This exam is open-book, open-notes, open-computer, open-Internet, but closed-other-people. You may, however, ask Jeff Ondich questions.

I know they're not all equally easy, but each question is worth 6 points anyway.

Explain your answers, but do so briefly.

1. List a few events that would cause an operating system's scheduler to get called.
   
   
2. Processes can be scheduled based on a strict priority system. That is, when each process is launched, it is assigned an integer priority, and when the scheduler is called for any reason, it runs the unblocked process whose priority is highest (choosing randomly if there is more than one highest-priority process).

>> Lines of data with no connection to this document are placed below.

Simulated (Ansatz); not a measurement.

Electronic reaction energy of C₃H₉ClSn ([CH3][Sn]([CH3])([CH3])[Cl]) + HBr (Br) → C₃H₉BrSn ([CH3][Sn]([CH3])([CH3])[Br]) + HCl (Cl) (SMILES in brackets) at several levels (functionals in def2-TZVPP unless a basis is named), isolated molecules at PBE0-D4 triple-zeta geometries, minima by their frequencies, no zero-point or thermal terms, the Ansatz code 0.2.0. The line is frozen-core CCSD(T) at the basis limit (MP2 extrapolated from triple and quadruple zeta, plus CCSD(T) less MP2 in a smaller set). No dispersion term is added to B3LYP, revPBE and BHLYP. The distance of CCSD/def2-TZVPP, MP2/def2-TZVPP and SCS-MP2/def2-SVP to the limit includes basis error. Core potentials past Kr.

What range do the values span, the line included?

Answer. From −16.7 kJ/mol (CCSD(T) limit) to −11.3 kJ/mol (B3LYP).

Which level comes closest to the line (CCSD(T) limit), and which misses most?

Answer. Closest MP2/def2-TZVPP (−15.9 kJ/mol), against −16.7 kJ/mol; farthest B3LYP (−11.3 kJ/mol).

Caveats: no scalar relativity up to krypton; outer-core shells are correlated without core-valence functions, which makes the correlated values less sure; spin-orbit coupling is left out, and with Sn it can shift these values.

   What are the problems with such a scheduling system? Briefly describe modifications to strict priority that would address these problems.
   
   

3. Consider Peterson's solution to the mutual exclusion problem, as shown in Figure 2-8 on page 37 of Tanenbaum. Suppose you try to modify it to handle three processes by changing N to 3, and changing enter_region to look like this:

   
   void enter_region( int process )
   {
   	int other1 = (process+1) % 3;
   	int other2 = (process+2) % 3;
   	interested[process] = TRUE;
   	turn = process;
   	while( turn == process  &&  (interested[other1] == TRUE || interested[other2] == TRUE) )
   	{
   	}
   }
   

   Using processes numbered 0, 1, and 2, describe a sequence of events that would cause a race condition with this version of enter_region.
   
   

4. Suppose we are using a 2-level page table system in which each second-level page table takes up exactly one page, and we have a 32-bit virtual address space with 4KB pages and 4 bytes per page table entry.
   
   
   • How many bytes will each program need to use to store the first-level page table?
   • Assuming that exactly one second-level page table is in memory and exactly half of its entries are valid, how many bytes of memory in our virtual address space actually reside in physical memory?
   • Why must the first-level page table always be in memory? What would happen if it weren't?
   
   
   
5. What is spooling, and for what is it commonly used? Where does the word "spool" come from?
   
   
6. The UNIX System V-based file system for Linux uses i-nodes that contain 10 direct block pointers, 1 single-indirect block pointer, 1 double-indirect block pointer, and 1 triple-indirect block pointer. If each block is big enough to hold 1024 32-bit block pointers, what is the maximum file size?
   
   
7. Create a UNIX file A. Then create a hard link B to A (using a "ln A B"), create a soft link C to A ("ln -s A C"), and finally delete A ("rm A"). Now execute "cat B" and "cat C". What happens in each case, and why?
   
   
8. Do problem 9 from Chapter 5 of Tanenbaum.
   
   
9. Do problem 13 from Chapter 6 of Tanenbaum.